Little did the firefighters know that in the next few minutes, after they had all gone back to dousing spot fires, an ember would sneak into the chalet. At 6 p.m., one of the firefighters noticed smoke coming out of a second-story window. A few minutes later, flames were leaping out of the window; within an hour, the 104-year-old chalet had been reduced to rubble.
“It was a gut punch,” one of the firefighters said. “For the past two hours we had worked hard and felt like we were going to be successful.”
On June 21, 10 months after the Sperry Chalet was destroyed, the National Park Service released an extensive independent investigation into how the historic chalet was lost last summer. The document provides intimate details of the beloved structure’s final hours, as well as recommendations for what firefighters can do in the future to protect historic structures from wildfires in national parks.
“We will use what we learned from the loss of this iconic structure to improve where we can safely do so,” stated National Park Service Fire Director Dan Buckley in a press release issued with the report. “The action items resulting from the investigation and review will inform us for managing risk in future similar situations.”
Secretary of the Interior Ryan Zinke ordered an independent review of the fire that destroyed Sperry soon after it burned on Aug. 31. Within weeks, investigators were at Sperry combing through the remains and interviewing the firefighters who tried to save it.
According to a detailed timeline in the report, the lightning-caused Sprague Fire started at approximately 8:36 p.m. on Aug. 10. Early on, after assessing the fire from the air and ground, fire managers believed they could contain the blaze, which by Aug. 12 had only scorched about 23 acres, with two Type 1 hotshot fire crews. At the time, there were more than 80 fires raging across the West, many of them threatening homes and lives, and 75 unfulfilled orders for Type 1 and Type 2 fire crews. Glacier Park officials closed off a large section of land around the blaze and quickly hatched a plan to fight the fire from the air, mostly with helicopters when they were available.
As part of the closure, the Sperry Chalet was evacuated on Aug. 11. On Aug. 14, fire officials identified the Sperry Chalet and Mount Brown Fire Lookout as “primary values at risk” of being impacted by the fire. On Aug. 16, six firefighters wrapped the lookout with fire-resistant material. That same day, another crew flew to the Sperry Chalet to start laying water hoses and install a sprinkler system on the dormitory and other nearby buildings. They also installed fire-resistant material on the wooden deck and first story of the dormitory.

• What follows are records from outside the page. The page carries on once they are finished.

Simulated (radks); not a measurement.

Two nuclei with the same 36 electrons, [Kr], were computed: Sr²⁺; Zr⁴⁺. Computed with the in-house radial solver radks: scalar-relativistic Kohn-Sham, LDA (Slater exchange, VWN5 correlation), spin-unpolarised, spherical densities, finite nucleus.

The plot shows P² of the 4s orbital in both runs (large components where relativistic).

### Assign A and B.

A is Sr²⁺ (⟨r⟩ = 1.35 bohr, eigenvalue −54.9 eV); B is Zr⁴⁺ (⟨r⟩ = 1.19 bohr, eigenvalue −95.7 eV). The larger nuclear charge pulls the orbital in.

Because the chalet was located on a rocky outcrop, fire managers believed it was unlikely the fire would move toward the building as a front, and that spot fires from hot embers were the bigger threat.
Although some members of the public wondered why the lookout was completely wrapped and not the chalet, the report’s authors noted that wrapping Sperry would have been unsafe and ineffective. In fact, because of the building’s many irregular shapes, wrapping it could have made the situation worse.
“Wrapping some of those areas could create additional pockets where embers could become trapped and negate the effort of wrapping,” officials wrote.
Throughout the second half of August, the Sprague Fire continued to grow in the hills east of Lake McDonald. On Aug. 16, a Type 3 incident management team was assigned to the blaze and more resources started to arrive.
On Aug. 31, the fire had burned 2,095 acres and was slowly inching toward Sperry. A forecast of gusty winds and low humidity had fire managers on edge, and “the (division supervisor) was expecting the Sperry Chalet to be impacted by fire that day,” according to the report.
Five people — four firefighters and one maintenance employee — were stationed at Sperry when fire activity, fueled by winds of 25 to 30 miles per hour, began to increase at 2:30 p.m. Over the next three hours, the firefighters battled “hundreds” of spot fires.
At 3:30 p.m., one of the firefighters noticed smoke coming from the corner of the roof on the Dining Hall. The firefighter told a colleague to “bring a Pulaski” and they approached the building. With the Pulaski, the firefighters pulled a “rat’s nest size pile” of burning debris from under the eave of the roof and quickly extinguished it.
Two hours later, with fire activity starting to slow and the number of spot fires decreasing, the firefighters regrouped near the Sperry dormitory. After discussing their situation for a few minutes, the firefighters split up again; some continued to patrol the area for spot fires while others sprayed water on buildings, including the dormitory.
At 6 p.m., one of the firefighters noticed smoke coming from a second-story window and radioed for backup. While one firefighter sprayed the dormitory with water, two others tried to go inside the building to see if they could fight the fire from within. The firefighters approached the building and opened a door to find smoke filling the entire structure.
“(It was) terrible brown smoke,” one of the firefighters said later. “It was so thick you could barely see your hands in front of you.”
The two firefighters tried to walk into the building but quickly retreated. The firefighters looked for another way in but were again halted by the smoke.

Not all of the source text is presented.